Tuesday, August 01, 2006
stop thinking about the apocalypse
I made a to-do list yesterday morning: make doctor appointment, call Michelle, get car into the mechanic, mock-up cover for Ann. Nearing the end of my tasks I stopped, thought a second, and wrote: stop thinking about the apocalypse. This task also received a little box to check-mark when complete.
Why, particularly when things in my life are changing for the better, does death come careening around every corner of my mind?
The weather is unbearably hot. I can't sleep at home because my little air conditioner just manages to cool the air three feet around it. I imagine myself fleeing to the mountains, to Canada, anyplace free of humidity. I daydream about ice and snow, and then remember I don't even like winter. I think, It's only going to get worse. I don't consider the circumstances romantically, the solidarity of the human race joining together to fight global warming. I prefer to panic.
And so I stepped on a nail sticking up out of the plywood in my old office. Not on purpose, of course. I'd been mindful of those nails sticking up after the carpet was pulled out, God only knows when I last had a tetanus shot. But then I left my shoes off when I went up to turn on the air conditioning and of course I stepped on one. It bled only a little, but I know myself: I'd be exhibiting all the signs of lockjaw by evening if I didn't get a shot. It isn't such a bother to go get one either, except that it was 99°F outside and my car is not working (and if it did it wouldn't have air conditioning), and my doctor was out of tetanus. The office suggested I go to the emergency room. No way.
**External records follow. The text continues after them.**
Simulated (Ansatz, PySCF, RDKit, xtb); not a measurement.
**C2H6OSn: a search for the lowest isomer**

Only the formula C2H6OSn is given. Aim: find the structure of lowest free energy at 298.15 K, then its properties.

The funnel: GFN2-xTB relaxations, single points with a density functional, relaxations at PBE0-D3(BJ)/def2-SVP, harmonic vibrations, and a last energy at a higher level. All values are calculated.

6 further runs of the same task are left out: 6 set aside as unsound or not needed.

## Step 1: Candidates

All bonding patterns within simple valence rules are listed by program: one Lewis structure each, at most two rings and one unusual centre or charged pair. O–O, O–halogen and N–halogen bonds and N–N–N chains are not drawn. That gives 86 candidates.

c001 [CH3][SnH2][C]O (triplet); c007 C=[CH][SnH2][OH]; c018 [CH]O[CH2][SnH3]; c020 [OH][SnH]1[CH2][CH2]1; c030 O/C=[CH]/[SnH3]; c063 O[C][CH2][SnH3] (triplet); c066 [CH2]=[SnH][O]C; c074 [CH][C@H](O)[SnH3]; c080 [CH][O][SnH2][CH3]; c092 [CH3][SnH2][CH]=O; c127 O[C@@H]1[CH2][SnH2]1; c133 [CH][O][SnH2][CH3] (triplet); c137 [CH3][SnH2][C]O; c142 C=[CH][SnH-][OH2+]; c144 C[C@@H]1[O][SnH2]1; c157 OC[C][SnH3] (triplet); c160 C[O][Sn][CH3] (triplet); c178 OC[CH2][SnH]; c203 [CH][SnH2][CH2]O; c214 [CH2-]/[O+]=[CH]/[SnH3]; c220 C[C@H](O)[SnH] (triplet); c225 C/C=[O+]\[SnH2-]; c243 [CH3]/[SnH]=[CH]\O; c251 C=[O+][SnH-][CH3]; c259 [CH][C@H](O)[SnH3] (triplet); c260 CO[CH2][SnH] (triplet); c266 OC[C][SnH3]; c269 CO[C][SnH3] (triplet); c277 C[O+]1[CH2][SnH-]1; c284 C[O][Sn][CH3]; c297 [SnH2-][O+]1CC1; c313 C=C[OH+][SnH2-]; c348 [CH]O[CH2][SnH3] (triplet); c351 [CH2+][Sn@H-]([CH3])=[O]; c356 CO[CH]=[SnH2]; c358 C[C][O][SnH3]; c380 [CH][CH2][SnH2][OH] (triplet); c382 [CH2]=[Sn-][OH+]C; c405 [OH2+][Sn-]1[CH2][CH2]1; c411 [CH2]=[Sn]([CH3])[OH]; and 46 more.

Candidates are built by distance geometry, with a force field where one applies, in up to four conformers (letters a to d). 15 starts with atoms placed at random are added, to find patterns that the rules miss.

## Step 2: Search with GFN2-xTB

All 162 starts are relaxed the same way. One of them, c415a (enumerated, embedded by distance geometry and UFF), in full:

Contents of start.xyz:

It's all messed-up I think. I didn't even want to turn the air conditioning on because I'm afraid it's causing global warming. But it's so hot outside because of global warming that I have to. And then when I go to turn it on I get a nail in the foot.
But it's not just global warming and lockjaw: it's death and heck, it's everywhere. In Israel, Lebanon, Somalia, my throat (I'm getting a sore throat--ok?). Clearly I've got things a bit out of perspective. Additionally, I don't have an uplifting ending for this entry. You'll have to wait until tomorrow for that, I have to think on it. (grin)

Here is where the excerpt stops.